In order to renew our tourist visas, we need to leave and re-enter Argentina every 3 months. Since Uruguay is only a short ferry ride away, and any other country is much much farther, we decided to go there for our first vacation from Buenos Aires. The first thing you should know about Uruguay is that it exists, even if most people don’t realize it does. The second thing you should know is it’s very similar to Argentina culturally and geographically, just smaller and less important, which gives them an inferiority complex you can sense whenever Uruguayans talk about Argentina.

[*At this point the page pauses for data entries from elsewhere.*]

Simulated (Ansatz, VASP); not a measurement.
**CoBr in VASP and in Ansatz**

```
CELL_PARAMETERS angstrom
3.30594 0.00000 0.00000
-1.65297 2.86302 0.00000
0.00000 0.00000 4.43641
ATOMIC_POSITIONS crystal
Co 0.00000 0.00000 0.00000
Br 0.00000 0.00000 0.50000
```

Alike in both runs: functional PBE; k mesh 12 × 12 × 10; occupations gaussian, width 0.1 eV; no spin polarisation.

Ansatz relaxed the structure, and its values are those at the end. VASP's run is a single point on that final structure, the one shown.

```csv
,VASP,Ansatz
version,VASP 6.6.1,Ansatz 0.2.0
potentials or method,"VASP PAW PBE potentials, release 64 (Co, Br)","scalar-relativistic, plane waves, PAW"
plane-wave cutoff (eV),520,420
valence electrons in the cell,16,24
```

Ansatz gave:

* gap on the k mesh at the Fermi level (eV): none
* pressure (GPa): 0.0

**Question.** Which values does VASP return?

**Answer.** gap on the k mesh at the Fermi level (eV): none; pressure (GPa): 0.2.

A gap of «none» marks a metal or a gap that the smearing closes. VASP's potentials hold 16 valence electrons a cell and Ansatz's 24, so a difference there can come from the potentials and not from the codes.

After the ferry ride across the border, we took a two-hour bus ride to Montevideo, the capital of Uruguay. We only spent a day there and didn’t see much of the city, but it was pleasant enough. The best part was being able to buy clothes at reasonable prices because Uruguay doesn’t have the high import taxes that Argentina has.
We then took another two-hour bus ride along the coast to Punta Del Este. If you say that name to anyone in South America, 99% of the time their reaction will be “it’s very expensive!” Punta Del Este is the fanciest, most expensive beach town in South America. It’s like Miami and the Hamptons combined. It’s where celebrities and rich people own beach condos and yachts, and where people from all over come to vacation. It’s not more expensive than any nice beach town in the U.S., but by South American standards, “it’s very expensive!” The city is nice, but the ocean is the coldest I’ve ever stepped foot in. And that’s as much of my body I was willing to put in the water.
Our first night there, our AirBnb the host cooked an “asado” (South American barbecue) and told us Uruguayans don’t like Argentinians because they’re full of themselves and have a bloated sense of importance. He also told us that he spends most of his days lying in his hammock and dealing weed out of his home. Marijuana is fully legalized in Uruguay, so he doesn’t break the law even though his garage is 100% filled to the brim with cannabis plants. During our stay, customers were constantly coming in and out of the house to buy his product.
He invited us to a big NYE party he was organizing. They had booked one of the DJs who wrote that “I like to move it move it” song, so you know I was game. He said he’d get us in at a discount: 250 Uruguyan pesos each, or around 9 dollars each. After selling us on the party, I told him I had to go to the ATM to get more pesos. The night before the party, I handed him 500 pesos for me and Aeriel. He was confused and asked if it was a joke. Then he told me it was 500 dollars…American dollars. He hadn’t specified the currency so I had assumed he wanted 500 pesos.
I was in disbelief while we had an awkward exchange wherein I told him we couldn’t spend that kind of money. (After investigating it later, what he was charging was a typical price for a big Punta Del Este NYE party. I’m just so accustomed to low prices down here, 9 dollars seemed much more likely than 250). Long story short, we ended up taking a $1 bus to the main part of the beach and watching the fireworks while drinking $3 boxed wine. Money well spent.
The next day, we made the day long journey back to Buenos Aires. We were happy to be back in familiar territory.